[Date Prev][Date Next][Thread Prev][Thread Next][Date Index][Thread Index]

latest on the Richmond cluster



hi steven,

   here is the latest. 

the good news is the cluster seems to be working at some level. some
of the behavior is significantly different from before the upgrade 
so we may still have some issues to resolve.

when i last left you i had submitted a large number of jobs (about 
115) to run and left for chicago for thanksgiving. things had looked 
good for smaller numbers of jobs. when i returned only the first 55 
jobs had been run. the remaining ones were sitting in the batch queue 
(used the bbq and atq commands to see this). even more strange was 
that the first 55 jobs that got submitted were still running root 
after 3 days!! i killed those jobs by hand (kill -9), the perl scripts 
finished up, and the jobs in the batch queue remained there and never 
got started.  my questions are the following.

1. is the apparent limit of 55 jobs fixed? can we raise it? it seems 
reasonable to run two jobs per machine (one per cpu). the 'atd -l ' 
command looks like it should work (according to the man page).

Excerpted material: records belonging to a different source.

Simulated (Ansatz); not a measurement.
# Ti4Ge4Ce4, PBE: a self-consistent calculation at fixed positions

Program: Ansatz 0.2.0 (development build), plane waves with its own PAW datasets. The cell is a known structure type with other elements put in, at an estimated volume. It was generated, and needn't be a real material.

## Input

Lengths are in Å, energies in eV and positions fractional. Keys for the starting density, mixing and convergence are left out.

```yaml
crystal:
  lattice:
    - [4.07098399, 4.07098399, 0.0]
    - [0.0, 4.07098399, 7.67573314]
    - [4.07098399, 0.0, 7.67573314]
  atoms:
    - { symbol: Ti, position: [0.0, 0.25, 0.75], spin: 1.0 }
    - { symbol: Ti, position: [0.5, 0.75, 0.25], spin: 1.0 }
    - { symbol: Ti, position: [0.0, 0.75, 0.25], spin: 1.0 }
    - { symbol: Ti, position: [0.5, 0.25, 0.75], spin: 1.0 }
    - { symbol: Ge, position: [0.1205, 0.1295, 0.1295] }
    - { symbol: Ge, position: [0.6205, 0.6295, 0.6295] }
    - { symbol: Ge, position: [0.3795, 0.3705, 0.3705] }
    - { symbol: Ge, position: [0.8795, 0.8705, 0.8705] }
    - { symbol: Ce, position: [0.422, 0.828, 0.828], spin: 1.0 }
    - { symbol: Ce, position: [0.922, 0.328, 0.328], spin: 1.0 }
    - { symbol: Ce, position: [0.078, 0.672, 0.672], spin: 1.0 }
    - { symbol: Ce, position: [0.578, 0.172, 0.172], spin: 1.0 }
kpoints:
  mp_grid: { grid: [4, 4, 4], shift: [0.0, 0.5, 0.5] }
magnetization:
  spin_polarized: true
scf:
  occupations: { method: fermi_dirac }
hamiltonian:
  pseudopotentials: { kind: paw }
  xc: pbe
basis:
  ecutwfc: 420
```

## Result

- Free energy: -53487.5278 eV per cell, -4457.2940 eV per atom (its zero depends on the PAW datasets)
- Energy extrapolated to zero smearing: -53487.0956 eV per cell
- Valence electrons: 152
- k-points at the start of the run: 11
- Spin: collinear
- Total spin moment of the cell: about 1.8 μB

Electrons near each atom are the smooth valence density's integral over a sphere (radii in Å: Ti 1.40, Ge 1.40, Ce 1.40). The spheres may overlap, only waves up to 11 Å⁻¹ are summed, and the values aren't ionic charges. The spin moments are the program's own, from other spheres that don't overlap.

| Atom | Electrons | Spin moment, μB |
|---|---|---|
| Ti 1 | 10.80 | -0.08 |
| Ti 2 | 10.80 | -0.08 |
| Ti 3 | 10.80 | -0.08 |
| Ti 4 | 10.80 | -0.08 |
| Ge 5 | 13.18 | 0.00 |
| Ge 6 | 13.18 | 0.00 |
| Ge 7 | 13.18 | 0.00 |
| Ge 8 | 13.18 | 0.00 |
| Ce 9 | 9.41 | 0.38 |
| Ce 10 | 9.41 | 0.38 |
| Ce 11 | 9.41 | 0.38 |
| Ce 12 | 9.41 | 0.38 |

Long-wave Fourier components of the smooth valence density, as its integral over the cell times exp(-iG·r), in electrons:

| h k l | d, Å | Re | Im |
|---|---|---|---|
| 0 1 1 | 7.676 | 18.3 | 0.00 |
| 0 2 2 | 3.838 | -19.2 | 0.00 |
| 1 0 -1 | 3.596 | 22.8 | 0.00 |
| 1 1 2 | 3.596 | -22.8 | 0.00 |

2. after i killed the long-running root executables, i thought the 
queued up jobs would get submitted, but they didn't. do you have any 
idea why?

3. i noticed that root found no good events even when it ran 
successfully with a smaller number of submitted jobs. this is 
mysterious since this code and these scripts worked before the 
upgrade. i will investigate this problem this week. if you have any 
ideas, please let me know.

4. the last problem i'm having is that i submitted some jobs tonight 
(sunday) and they immediately go into the 'b' queue and don't get 
submitted. they are listed under the atq command, but do not appear 
when i execute the bbq command. this i don't understand.

let me know what you think.

jerry

-- 
Dr. Gerard P. Gilfoyle
Physics Department                e-mail: ggilfoyl@richmond.edu
University of Richmond, VA 23173  phone:  804-289-8255
USA                               fax:    804-289-8482